However it is with regard to the Anambra State elections on which a supplementary election is slated for today that I want to make some observations. After this I will go back to how Lagos State is tackling agriculture and transportation with focussed innovation and commitment.
Almost all parties that took part in the Anambra State elections last Saturday admitted that it was and shoddily organised and that INEC officials performed below expectations in terms of availability of materials on time and on integrity. Post election, however Anambra State outgoing Governor Peter Obi, whose party APGA won the elections said that his government only prevented the other parties that wanted to rig from doing so and that if the elections were held ten times over APGA would still win. Which is not surprising given the fact that no less a person than the President of the Republic came to Anambra to campagn surprisingly not for the PDP but for the return of Obi’s APGA successor. The President even announced that he was not going to Commonwealth Heads of Governments Meeting – CHOGM – in Sri LANKA because of the Anambra state guber elections. Since this was after the President’s pilgrimage to Jerusalem during which he was very much in the company of the sole APGA governor in Nigeria, it is not difficult to guess why personal loyalty has taken pre eminence over party loyalty. This is because even as the PDP, the President’s party was announcing that it will take part in the supplementary elections today, its candidate at the elections who could not find his name and that of members of his family on the ballot last Saturday, was calling for fresh elections like the other parties that contested last Saturday’s Anambra state guber polls. Which shows that the Anambra state elections has just jump the usual and expected post election razzmatazz and rig marole peculiar to Nigeria’s elections. These invariably end up in legal gymnastics at the law courts where lawyers and judges determine who wins elections in a blantant usurpation of the rights of voters who in a free and fair election in a genuine democracy should choose the winner the ballot box as at last Saturday in Anambra State.

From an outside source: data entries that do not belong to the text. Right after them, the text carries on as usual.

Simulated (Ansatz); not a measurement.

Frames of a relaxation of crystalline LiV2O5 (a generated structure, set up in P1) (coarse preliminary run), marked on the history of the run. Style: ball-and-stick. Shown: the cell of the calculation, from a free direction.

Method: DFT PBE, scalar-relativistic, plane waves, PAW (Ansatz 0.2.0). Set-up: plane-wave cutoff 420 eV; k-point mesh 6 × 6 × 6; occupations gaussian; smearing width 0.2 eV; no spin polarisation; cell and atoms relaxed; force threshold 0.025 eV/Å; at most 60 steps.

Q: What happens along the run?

As elections in Anambra State were making a mockery of democracy in Nigeria, the two events I attended in Lagos State this week provided a silver lining in the cloudy horizon of Nigeria’s murky electoral politics, first in agriculture and secondly in transportation. An army, it was often famously said in ancient times, marches on its belly. In modern times however, so also do states, and nation -states, and no state in Nigeria knows and aims at achieving this more than the present BRF Administration through its Ministry of Agriculture under the leadership of its permanent Secretary Dr Bashorun.
I got a rare insight of the lagos State food security strategy when I attended a retreat organised by the Favorites Club of Lagos under its flamboyant president and the State Commissioner for Home Affairs, Prince Oyin Danmole in Badagry last weekend. The theme of the retreat was – ‘Social Clubs and Economic Empowerment‘. The State Ministry of Agriculture’s Permanent Secretary-PS-led a team of the Ministry’s Directors on a presemtation on Agriculture in Lagos State but it was the PS himself who was the high priest and
high pitch salesman of the State’s people oriented approach to agriculture. This strategy has the sole aim of making Lagos State feed its awesomely large population from within the state in all aspects of food availabilty, production and sufficiency. More importatntly the state is asking anyone who cares to come and have a stake in the ‘food basket’ project as investors because it knows it cannot go it alone. Which is like asking Lagosians to come and get wealth and prosperity on a platter of gold by investing in Agriculture with the state providing the infrastructure and helping out with the needed credit and facilities for potential investors and stake holders. To me that was unbelievable and almost un Nigerian but then, when we went to the Songhai farm project and I ate an harvested sweet corn, uncooked and so delicious, I knew something great was happening in Lagos state. When I saw Nigerian youths on training on the farm on the YES- Youth Empowerment Scheme – then I conceded that there is still hope for Nigeria in terms of meaningful economic planning and development, starting with the way Lagos State government is tackling food security pragmatically and heads on for positive, socio economic transformation of society and the environment in Lagos State.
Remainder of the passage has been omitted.